Quote:
Originally Posted by Phormic Acid
That certainly has potential. However, I think it would be very tricky to apply it as a general technique to all websites. Cookies can be set by JavaScript (and Java), so you can’t rely on the Set-Cookie headers from the server alone. If you were to look at the Cookie headers sent by the browser, you won’t have information on the path, domain or, most importantly, the expiry time.
If you’re not going to store raw information, but only one-way hash values, even using Set-Cookie headers has limitations.
- Cookies are assigned not just to a particular domain, but to a particular path within each domain. I don’t usually allow cookies to be set, but I’ve gone around trying to pick up a representative sample. They all had path=/. So, in practice, you might be able to recognise the same user accessing any page of a website, using the cookie hash for any other page.
- Cookies have an expiry time. If you wanted to recognise the same user using both the same browsing session and a different one, you would need to create two different hash values – one containing all cookies and one containing only long-lived cookies. The occasional cookie with an expiry time in the very near future could be treated the same as a session cookie.
- Cookies for a domain can be set by more than one website. For example, site1.example.com and site2.example.com can both set cookies for the same domain of .example.com. So, site1.example.com could return cookies set by site2.example.com, and vice versa.

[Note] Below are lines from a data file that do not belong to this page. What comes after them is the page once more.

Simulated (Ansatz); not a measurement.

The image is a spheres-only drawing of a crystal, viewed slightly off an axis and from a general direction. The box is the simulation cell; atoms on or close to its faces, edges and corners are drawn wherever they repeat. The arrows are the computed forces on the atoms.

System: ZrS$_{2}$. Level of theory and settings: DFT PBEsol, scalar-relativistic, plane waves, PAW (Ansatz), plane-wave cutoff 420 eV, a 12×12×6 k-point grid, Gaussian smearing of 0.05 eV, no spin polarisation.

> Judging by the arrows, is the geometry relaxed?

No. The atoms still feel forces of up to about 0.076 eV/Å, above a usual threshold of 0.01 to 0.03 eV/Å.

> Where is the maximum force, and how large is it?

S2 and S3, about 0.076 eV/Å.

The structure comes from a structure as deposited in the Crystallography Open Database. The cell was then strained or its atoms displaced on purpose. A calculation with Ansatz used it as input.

You could try to hash the cookie header sent with the request for the final object within a page that’s stored within the same domain as the page itself. However, it might be better to teach the system which cookies are important. If an international user clicks on, say, http://news.bbc.co.uk/2/hi/africa/7470304.stm, you’ll see something like:
GET /adj/bbccom.live.site.news/news_africa_content;... HTTP/1.1
Host: ad.doubleclick.net
Referer: http://news.bbc.co.uk/2/hi/africa/7470304.stm
Cookie: id=80000282f0e0ca4 If the user got to that BBC page by clicking through one of your doctored search pages, even if DoubleClick aren’t one of your advertising networks, you can now link that user’s DoubleClick identifier to your own one for that user. You now get to track them across all websites that use DoubleClick, which I believe is a lot.
|
Now that's a deviously brilliant idea

, I'd figured it would be better to manually pick out persistent cookie values on sites such as google, amazon, ebay, bbc etc, that you could use to uniquely identify the user, which with a lot of work you might eventually cover a fair number of the most popular sites, but completely overlooked all the tracking networks cookies!
Combine that lot together and fill in the blanks by using referrer, IP address + agent string and I think you'd have a very effective, transparent tracking system. You'd probably only need to occassionally tamper with the user's data stream to check for your opt-out cookie (in fact you might just as well only check for an opt-out cookie when their browser requests one of your adverts).
I guess it wouldn't be a bad idea to trick the user's browser into requesting various tracking sites by tampering with the traffic while they are visiting a site such as Google so you could link all the tracking cookies you're monitoring, plus their google/search engine login cookie and your own tracking cookie together more easily.